Published 9/8/2023

Enroot on Slurm for Distributed ML: Part 1

How to use Enroot on Slurm for containerized multi-node training.

This is part 1 of a 2-part series. Part 2 is available here.

In the lab where I work, we have access to a High Performance Computing (HPC) environment that uses the Slurm Workload Manager. Our HPC runs RHEL (Red Hat Enterprise Linux) 7, and individual users have significantly restricted permissions. We don't have sudo access and can't access the internet from the compute nodes.

In fact, the process of loading packages and updating drivers from inside a compute node is so difficult that it makes distributed training using modern software incredibly complicated. Luckily, there's a solution: containerization.

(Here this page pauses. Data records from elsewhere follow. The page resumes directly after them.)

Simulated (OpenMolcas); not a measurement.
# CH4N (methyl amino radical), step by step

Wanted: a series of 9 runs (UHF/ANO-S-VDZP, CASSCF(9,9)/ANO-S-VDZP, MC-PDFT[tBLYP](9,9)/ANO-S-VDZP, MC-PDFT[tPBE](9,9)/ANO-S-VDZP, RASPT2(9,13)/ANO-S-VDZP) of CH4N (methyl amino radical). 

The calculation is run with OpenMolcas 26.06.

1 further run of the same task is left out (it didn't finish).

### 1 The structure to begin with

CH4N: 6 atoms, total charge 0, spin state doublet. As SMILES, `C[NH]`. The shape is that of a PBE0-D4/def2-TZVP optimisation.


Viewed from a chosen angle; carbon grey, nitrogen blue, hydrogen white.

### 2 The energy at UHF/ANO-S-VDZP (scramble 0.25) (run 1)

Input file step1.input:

We'll use Docker to build an image on our local machine that contains all of the packages we need. Then we can transfer that image to the HPC, and use it to run our training script.

Step 1: Build a Docker Image Locally

I already wrote about the Docker setup I use for machine learning, so I won't repeat myself here. The important thing is that you have a tagged Docker image with the packages you need to run your training script. Mine uses Ubuntu 20.04 and CUDA 11.8.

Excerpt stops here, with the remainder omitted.